First Lady Requires More Than Twenty Attendants

“In my own life, in my own small way, I have tried to give back to this country that has given me so much,” she said. “See, that’s why I left a job at a big law firm for a career in public service, ” –Michelle Obama

Michele Obama doesn’t receive a salary to serve as the First Lady and she isn’t required to perform any official duties. But she has an unprecedented number of staffers to cater to her every whim and to satisfy her every request during a recession.  Mary Lincoln was chastised for purchasing china for the White House during the Civil War, and Mamie Eisenhower had to pay the salary for her personal secretary.

How things have changed. If you’re one of the Americans who’s out of work, had your salary cut, earning less than subsistence wages, or serving up fast food just to earn a few bucks to make ends meet, then you should be outraged at the benefits package for these servants of Ms. Michelle. They receive the same one as members of the National Security and Defense Departments, and the bill for these assorted lackeys is paid by the taxpayers:

1. $172,200 – Sher, Susan (Chief Of Staff)

2. $140,000 – Frye, Jocelyn C. (Deputy Asst. to the President & Director of Policy & Projects for the First Lady)

3. $113,000 – Rogers, Desiree G. (Special Assistant to the President and White House Social Secretary)

4. $102,000 – Johnston, Camille Y. (Special Assist. to the President & Director of Communications for the  First Lady)

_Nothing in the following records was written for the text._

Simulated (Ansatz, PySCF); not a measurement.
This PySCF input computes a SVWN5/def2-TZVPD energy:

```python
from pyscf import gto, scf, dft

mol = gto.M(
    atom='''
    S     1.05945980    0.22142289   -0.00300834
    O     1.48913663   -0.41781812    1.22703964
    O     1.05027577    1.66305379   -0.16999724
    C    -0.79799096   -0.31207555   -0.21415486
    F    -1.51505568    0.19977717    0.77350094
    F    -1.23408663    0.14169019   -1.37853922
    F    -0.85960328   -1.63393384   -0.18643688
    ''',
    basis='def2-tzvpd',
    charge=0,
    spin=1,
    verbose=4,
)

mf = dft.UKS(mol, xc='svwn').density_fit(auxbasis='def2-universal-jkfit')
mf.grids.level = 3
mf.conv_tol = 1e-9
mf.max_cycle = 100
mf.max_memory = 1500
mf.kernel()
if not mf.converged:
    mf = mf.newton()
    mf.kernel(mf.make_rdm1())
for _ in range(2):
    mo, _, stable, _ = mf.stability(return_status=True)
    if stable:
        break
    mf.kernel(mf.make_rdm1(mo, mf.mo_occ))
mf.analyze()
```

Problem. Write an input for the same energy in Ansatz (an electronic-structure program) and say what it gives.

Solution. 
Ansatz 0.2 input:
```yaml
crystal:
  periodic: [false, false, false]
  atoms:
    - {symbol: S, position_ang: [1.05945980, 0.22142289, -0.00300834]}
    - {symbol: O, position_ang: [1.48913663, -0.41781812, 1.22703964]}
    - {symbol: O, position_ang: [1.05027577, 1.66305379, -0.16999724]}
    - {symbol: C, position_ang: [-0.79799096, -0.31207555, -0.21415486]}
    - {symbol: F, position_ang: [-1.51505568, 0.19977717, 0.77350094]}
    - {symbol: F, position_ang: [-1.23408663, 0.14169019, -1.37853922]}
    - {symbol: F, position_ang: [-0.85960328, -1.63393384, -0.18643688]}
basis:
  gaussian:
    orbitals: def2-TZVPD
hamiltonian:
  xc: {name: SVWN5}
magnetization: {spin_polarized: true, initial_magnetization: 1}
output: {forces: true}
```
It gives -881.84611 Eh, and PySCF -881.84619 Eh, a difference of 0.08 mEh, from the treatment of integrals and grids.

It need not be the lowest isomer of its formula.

6. $90,000 – Medina , David S. (Deputy Chief Of Staff to the First Lady)

7. $84,000 – Lelyveld, Catherine M. (Director and Press Secretary to the First Lady)

8. $75,000 – Starkey, Frances M. (Director of  Scheduling and Advance for the First Lady)

9. $70,000 – Sanders, Trooper (Deputy Director of Policy and Projects for the First Lady)

10. $65,000 – Burnough, Erinn J. (Deputy Director and Deputy Social Secretary)

11. $64,000 – Reinstein, Joseph B. (Deputy Director and Deputy Social Secretary)

12. $62,000 – Goodman, Jennifer R. (Deputy Director of Scheduling and Events Coordinator for the First Lady)

13. $60,000 – Fitts, Alan O. (Deputy Director of Advance and Trip Director for the First Lady)

14. $57,500 – Lewis, Dana M. (Special Assistant and Personal Aide to the First Lady)

15. $52,500 – Mustaphi, Semonti M. (Associate Director and Deputy Press Secretary to the First Lady)

16. $50,000 – Jarvis, Kristen E. (Special Assistant for Scheduling and Traveling Aide to the First Lady)

17. $45,000 – Lechtenberg, Tyler A. (Associate Director of Correspondence for the First Lady)

18. $43,000 – Tubman, Samantha (Deputy Associate Director, Social Office)

19. $40,000 – Boswell, Joseph J. (Executive Assistant to the Chief Of Staff to the First Lady)

20. $36,000 – Armbruster, Sally M. (Staff Assistant to the Social Secretary)

21. $35,000 – Bookey, Natalie (Staff Assistant)

22. $35,000 – Jackson, Deilia A. (Deputy Associate Director of Correspondence for the First Lady)

There has never been anyone in the White House at any time who has created such an army of staffers whose sole duties are the facilitation of the First Lady’s social life. One wonders why she needs so much help, at taxpayer expense, when Hillary only had three; Jackie Kennedy one; Laura Bush one, and prior to Mamie Eisenhower personal assistants came from the President’s own pocket.

Note: This does not include makeup artist Ingrid Grimes-Miles, 49, and “First Hairstylist” or Johnny Wright, 31, both of whom traveled aboard Air Force One to Europe.

At this price, we can’t afford any more “non-paid” public servants.